Archived-At: <https://mailarchive.ietf.org/arch/msg/add/X9AFNk4UUtuqC9XNn1D_Gqez9Nk>
Subject: Re: [Add] Mozilla's DoH resolver policy
X-BeenThere: add@ietf.org
X-Mailman-Version: 2.1.29
Precedence: list
List-Id: Applications Doing DNS <add.ietf.org>
List-Unsubscribe: <https://www.ietf.org/mailman/options/add>, <mailto:add-request@ietf.org?subject=unsubscribe>
List-Archive: <https://mailarchive.ietf.org/arch/browse/add/>
List-Post: <mailto:add@ietf.org>
List-Help: <mailto:add-request@ietf.org?subject=help>
List-Subscribe: <https://www.ietf.org/mailman/listinfo/add>, <mailto:add-request@ietf.org?subject=subscribe>
X-List-Received-Date: Thu, 11 Apr 2019 11:36:52 -0000

On Wed, 10 Apr 2019, Martin Thomson wrote:

> We don't believe that DNSSEC is essential to our primary goals, which are improving privacy of browsing activity.

But I assume it is also not your goal to reduce security for those who
chose mozilla products? You are offering your users a DNS system
override, yet you seem to find it acceptable if that results in a less
secure but more private DNS server being used. That is concerning.

> As a browser, we can't condition our behaviour on whether DNSSEC was present and valid for a variety of reasons (some of which we might discuss separately)

You can but you won't. But I agree there is no need to discuss that
here.

> but we do value resolvers that perform DNSSEC validation.

But you won't value it enough to make it a requirement, even though it
is a core part of the specification of DNS? Again, if you are
reconfiguring a system resource within the application, at the very
least do not reduce security. Requiring DNSSEC validation is a
no-brainer. Those who do not desire such security already can not use
DNSSEC by not sending the DO bit in the query, as you already not do
yourself in the mozilla products. But at this point, you would be
reducing my security and i will have to disable your privacy feature.

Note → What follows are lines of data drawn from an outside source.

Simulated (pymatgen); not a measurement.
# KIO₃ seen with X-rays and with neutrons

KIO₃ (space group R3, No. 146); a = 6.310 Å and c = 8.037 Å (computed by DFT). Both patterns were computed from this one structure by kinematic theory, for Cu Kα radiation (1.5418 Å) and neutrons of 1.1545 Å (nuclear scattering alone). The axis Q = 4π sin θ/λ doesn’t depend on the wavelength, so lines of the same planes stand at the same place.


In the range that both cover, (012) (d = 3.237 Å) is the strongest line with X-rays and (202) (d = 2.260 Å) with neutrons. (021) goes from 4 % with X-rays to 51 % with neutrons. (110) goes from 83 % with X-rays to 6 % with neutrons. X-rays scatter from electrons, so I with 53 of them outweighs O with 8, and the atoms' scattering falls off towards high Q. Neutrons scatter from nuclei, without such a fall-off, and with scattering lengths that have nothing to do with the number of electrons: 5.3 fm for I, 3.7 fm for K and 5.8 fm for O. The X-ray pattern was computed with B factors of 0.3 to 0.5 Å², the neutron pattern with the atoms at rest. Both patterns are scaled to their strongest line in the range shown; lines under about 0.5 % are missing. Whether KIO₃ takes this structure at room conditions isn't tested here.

> Requiring query minimization is in keeping with the privacy goal,

Don't make this security versus privacy. Enhance privacy without paying
with security.

> whereas DNSSEC requirements would expand the scope more than we were comfortable with.

I understand your discomfort of still not supporting core fundamental
security technologies that prevent DNS spoofing. It should make you
even more uncomfortable that you are redirecting people to other DNS
servers that might actively support DNS spoofing. Having a policy where
you do not want servers to use RPZ DNS filtering, but not require them
to support the DNS protocol parts that can prove they are not
maliciously modifying DNS, is a policy mistake.